Movie Fights: Jackie Chan vs Benny “the Jet” Urquidez
September 03, 2018
In his interview in The Incredibly Strange Film Show , Jackie Chan complained that the Hollywood stuntmen (pre-2000s) weren’t used to the speed of Hong Kong fighting, so their reactions were too slow. Jackie would hit them three times and they would only react once. Maybe this is why he enlisted actual fighters like Benny “the Jet” Urquidez for some of his best movie fights.
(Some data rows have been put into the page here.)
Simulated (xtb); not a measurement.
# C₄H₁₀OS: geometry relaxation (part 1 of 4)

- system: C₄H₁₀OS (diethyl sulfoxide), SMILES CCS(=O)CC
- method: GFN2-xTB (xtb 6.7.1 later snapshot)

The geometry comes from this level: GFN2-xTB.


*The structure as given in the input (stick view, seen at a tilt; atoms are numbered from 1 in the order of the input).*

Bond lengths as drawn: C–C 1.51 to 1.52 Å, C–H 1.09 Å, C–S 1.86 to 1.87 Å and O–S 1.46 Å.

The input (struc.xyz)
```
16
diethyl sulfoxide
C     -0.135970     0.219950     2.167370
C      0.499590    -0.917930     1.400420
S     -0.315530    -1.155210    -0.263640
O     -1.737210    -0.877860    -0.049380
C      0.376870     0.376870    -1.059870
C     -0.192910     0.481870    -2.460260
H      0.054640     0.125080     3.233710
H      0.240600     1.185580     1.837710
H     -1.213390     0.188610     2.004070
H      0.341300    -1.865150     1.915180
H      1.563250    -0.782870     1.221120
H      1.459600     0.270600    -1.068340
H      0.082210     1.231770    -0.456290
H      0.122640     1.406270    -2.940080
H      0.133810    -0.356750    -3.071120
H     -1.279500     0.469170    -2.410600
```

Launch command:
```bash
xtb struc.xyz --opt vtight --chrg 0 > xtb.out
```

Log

Benny Urquidez was one of the early fighters in the crazy American kickboxing/Full-contact Karate scene, along with Bill “Superfoot” Wallace and Chuck Norris. Those early attempts to incorporate other forms of martials arts into professional matches were a Wild West of vague rules and wildly different fighting styles. Despite these hurdles, Urdiquez had a record of 49–1–1 (win-loss-draw) with 35 knockouts. And those draws and losses were probably wins, and more due to problems with the fight promoters (his “loss” was supposed to be an exhibition, not a scored match).
The movie Meals on Wheels was one of the sillier entries starring the three kung fu brothers who had grown up together in one of Hong Kong’s Peking Opera schools, Sammo Hung , Yuen Biao , and Jackie Chan (they made at least four movies as a trio). Yet it had one of the best (and most realistic, in its way) fight scenes of Jackie’s long career. Half way through the fight (which he is losing), Jackie decides to pretend it is just a training bout, to take the pressure off. He switches to a looser approach (reminiscent of Bruce Lee’s bout fight with Chuck Norris in The Chinese Connection ).